There’s still a lot left to learn.
With the Mediterranean Sea as a backdrop, Gov. Ron DeSantis speaks to reporters ahead of the first-full day of a Florida trade delegation trip to Israel. [Florida Governor's Office]
With the Mediterranean Sea as a backdrop, Gov. Ron DeSantis speaks to reporters ahead of the first-full day of a Florida trade delegation trip to Israel. [Florida Governor's Office]
Published Jul. 5, 2019|Updated Jul. 8, 2019

It’s been more than a month since Gov. Ron DeSantis and nearly 100 other elected officials, business executives, top-tier lobbyists and academics returned from their trade mission to Israel, yet information about the trip’s financing is still highly limited.

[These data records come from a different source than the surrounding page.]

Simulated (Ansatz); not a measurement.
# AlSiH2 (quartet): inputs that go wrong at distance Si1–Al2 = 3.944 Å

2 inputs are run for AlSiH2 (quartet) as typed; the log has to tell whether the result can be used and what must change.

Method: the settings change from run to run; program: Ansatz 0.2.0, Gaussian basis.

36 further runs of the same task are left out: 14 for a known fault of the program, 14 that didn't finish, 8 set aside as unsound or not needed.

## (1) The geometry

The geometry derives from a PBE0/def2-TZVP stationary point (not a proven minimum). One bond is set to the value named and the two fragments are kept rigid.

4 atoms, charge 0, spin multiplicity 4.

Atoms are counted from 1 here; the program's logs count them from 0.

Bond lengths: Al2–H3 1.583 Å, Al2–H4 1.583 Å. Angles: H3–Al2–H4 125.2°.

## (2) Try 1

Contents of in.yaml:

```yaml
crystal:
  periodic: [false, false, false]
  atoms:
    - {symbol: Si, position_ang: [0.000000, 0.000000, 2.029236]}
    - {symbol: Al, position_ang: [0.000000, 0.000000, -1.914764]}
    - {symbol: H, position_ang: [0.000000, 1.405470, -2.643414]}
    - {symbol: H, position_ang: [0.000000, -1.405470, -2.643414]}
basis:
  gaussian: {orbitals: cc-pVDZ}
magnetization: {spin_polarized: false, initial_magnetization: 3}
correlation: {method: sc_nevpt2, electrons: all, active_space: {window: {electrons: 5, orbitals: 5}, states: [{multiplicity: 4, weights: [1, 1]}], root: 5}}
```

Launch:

DeSantis has been staunchly pro-Israel since his time in Congress, which has earned him the backing of high profile pro-Israel campaign donors from across the country who served as an early support network for his rise to governor.

He had promised that this trip would be a historic opportunity to drum up international investments in Florida businesses, and many agreements were signed between Florida universities and companies and Israeli counterparts. But international trips are also far from public view, and members of the media unsuccessfully sued the Florida Cabinet for holding a meeting in Jerusalem, half a globe away from their constituents.

As the facts slowly emerge, here are five things we know so far about how that trip was paid for, and how much it’s expected to cost you:

Florida Cabinet meets in Jerusalem. Left to right: Attorney General Ashley Moody, Gov. Ron DeSantis, Chief Financial Officer Jimmy Patronis and Commissioner of Agriculture Nikki Fried. [Florida Channel]
Florida Cabinet meets in Jerusalem. Left to right: Attorney General Ashley Moody, Gov. Ron DeSantis, Chief Financial Officer Jimmy Patronis and Commissioner of Agriculture Nikki Fried. [Florida Channel]
  1. Taxpayers are on the hook for nearly $30,000, but that’s just an early estimate. That figure represents travel costs for Agriculture Commissioner Nicole “Nikki” Fried, her staff and security, as well as one staff member each in the attorney general’s office and the chief financial officer’s office, according to records released to the Times/Herald. Fried traveled ahead of the rest of the Florida Cabinet to hold her own meetings, and that portion of her trip was covered by taxpayer money, according to her spokesman, Franco Ripple.
  2. What about DeSantis, Attorney General Ashley Moody and Chief Financial Officer Jimmy Patronis? Their offices have said they used private funding provided through Enterprise Florida, the state’s business development arm that collects dues of $50,000 apiece from its corporate board members and also generates corporate sponsorships. Some of Fried’s hotel stays and other expenses were also covered by Enterprise Florida once she joined the rest of the group, her office said. The governor’s office has not yet released records related to the travel of their four staff members who attended the trip.
  3. Members of the delegation stayed in a Hilton in Tel Aviv and the luxury David Citadel Hotel in Jerusalem, which both cost around $400 per night. Kathleen Keenan, a spokeswoman for Enterprise Florida, told the News Service of Florida that they chose the group’s hotels based on security and the capacity to allow about 90 rooms to all be blocked off.
  4. As for the two state senators, Sens. Lauren Book of Plantation and Wilton Simpson of Trilby, who traveled with the group to Israel, they paid their own way, according to Senate spokeswoman Katie Betta.
  5. There are still unanswered questions. For one, we still don’t know how the four Florida House members paid for their trip. The House has not yet released records associated with their expenses. At least one state representative, Rep. Joe Geller of Aventura, said he was using funds from the Legislature’s travel budget, which comes from taxpayers. Enterprise Florida has said that it takes 45 to 60 days to estimate the total cost of a trip. As of Friday, we’re at Day 35.